31 percent of Americans are either underemployed or unemployed

An overwhelming 31 percent of Americans describe their current employment situation as being either underemployed or unemployed.

In addition, 34 percent of those who described themselves as being underemployed working full time say that they have jobs below their skill level.

The new report from Mintel reveals that around 7 percent of Americans who work full-time have had to choose jobs that are well below their skill level.

17 percent reported that they are not making as much today as they were a couple of years ago, this rate was particularly high among adults between the age of 45 and 54 – when people should normally be at their peak earning power.

Fiona O’Donnell, lifestyles and leisure analyst at Mintel, said that “unemployment and underemployment are driven by a number of factors including the rate of economic growth, job creation, the amount of government spending, structural changes in the labor force, and skills, occupational or locational mismatches,”

She added:

“It may be easy to dismiss these adults as ‘down and out,’ but the millions of underemployed represent a market opportunity. Although their earnings power may be compromised, they still need goods and services. Companies that offer good value and treat these consumers with respect can reap the rewards over the long run, netting a loyal customer.”

The majority of Americans have the same attitude towards debt. 69 percent of all respondents said that they believe it is very risky (and dangerous) to go into debt. In fact, according to the latest COUNTRY Financial Security Index® survey, most Americans feel that their financial security has not improved, despite  economic recovery beginning around mid-2009.

A relatively high number of respondents (84 percent) understood how to manage debt responsibly, saying that it is vital to pay off more than the minimum amount when paying off debts and 81 percent said that it is necessary to make sacrifices to make debt payments.

Fiona O’Donnell concluded that properly targeting the under- and unemployed in marketing could provide many long term loyal customers:

“Marketing to the under- and unemployed requires tact and sensitivity in order not to remind those in this situation that they are living on the edge or to make them feel less deserving than others. The likely reward for providing products and services of value during this time of need is a loyal customer for the long run.

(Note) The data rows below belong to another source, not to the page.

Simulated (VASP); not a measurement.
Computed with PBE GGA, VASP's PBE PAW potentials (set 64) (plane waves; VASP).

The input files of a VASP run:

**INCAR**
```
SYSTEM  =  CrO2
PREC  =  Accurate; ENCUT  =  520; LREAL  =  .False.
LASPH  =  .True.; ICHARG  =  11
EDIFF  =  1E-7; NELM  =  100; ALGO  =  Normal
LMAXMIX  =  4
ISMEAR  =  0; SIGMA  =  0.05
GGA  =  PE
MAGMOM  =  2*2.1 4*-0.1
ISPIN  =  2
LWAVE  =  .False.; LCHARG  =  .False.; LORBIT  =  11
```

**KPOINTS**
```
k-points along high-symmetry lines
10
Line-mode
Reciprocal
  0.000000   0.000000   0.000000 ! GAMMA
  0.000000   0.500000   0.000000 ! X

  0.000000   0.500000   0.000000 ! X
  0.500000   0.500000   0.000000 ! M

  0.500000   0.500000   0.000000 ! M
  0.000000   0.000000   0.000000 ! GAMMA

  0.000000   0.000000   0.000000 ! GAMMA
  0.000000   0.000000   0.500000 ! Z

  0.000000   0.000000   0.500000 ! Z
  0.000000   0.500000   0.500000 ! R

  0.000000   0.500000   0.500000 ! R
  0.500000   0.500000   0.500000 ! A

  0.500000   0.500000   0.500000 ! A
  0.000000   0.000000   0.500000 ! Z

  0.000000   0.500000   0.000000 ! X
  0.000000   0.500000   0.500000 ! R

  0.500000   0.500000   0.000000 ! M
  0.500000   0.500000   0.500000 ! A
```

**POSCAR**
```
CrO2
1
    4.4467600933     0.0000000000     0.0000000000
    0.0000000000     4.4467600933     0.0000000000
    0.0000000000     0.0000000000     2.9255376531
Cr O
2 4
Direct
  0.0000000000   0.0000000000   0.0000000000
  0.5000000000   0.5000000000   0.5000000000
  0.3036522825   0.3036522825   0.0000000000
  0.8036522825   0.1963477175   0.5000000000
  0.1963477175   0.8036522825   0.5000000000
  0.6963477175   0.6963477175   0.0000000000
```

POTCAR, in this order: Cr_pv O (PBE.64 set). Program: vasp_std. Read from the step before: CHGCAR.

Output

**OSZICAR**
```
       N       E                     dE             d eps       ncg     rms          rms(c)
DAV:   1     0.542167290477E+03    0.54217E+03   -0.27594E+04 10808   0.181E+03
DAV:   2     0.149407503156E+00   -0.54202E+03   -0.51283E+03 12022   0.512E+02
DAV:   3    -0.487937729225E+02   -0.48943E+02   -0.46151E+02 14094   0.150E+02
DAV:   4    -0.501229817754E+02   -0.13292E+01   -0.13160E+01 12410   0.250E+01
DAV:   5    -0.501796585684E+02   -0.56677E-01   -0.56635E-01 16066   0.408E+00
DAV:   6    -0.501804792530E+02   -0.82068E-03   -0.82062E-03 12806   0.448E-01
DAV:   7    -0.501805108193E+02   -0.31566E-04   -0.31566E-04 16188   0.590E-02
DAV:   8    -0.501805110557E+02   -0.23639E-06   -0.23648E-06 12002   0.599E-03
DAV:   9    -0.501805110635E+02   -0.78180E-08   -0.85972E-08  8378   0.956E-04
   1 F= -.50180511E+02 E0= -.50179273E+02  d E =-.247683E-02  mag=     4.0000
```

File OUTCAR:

In addition to using traditional and online advertising (judiciously to lower marketing expenses and pass the savings on to the consumer) and social media, the focus of marketing attention should be on providing promotional pricing.

The under- and unemployed are highly price sensitive and seek out sales. Coupons, sales circulars (physical or digital), special offers, deals on Groupon, Facebook, and other deal sites and creating value brands can all be effective strategies.”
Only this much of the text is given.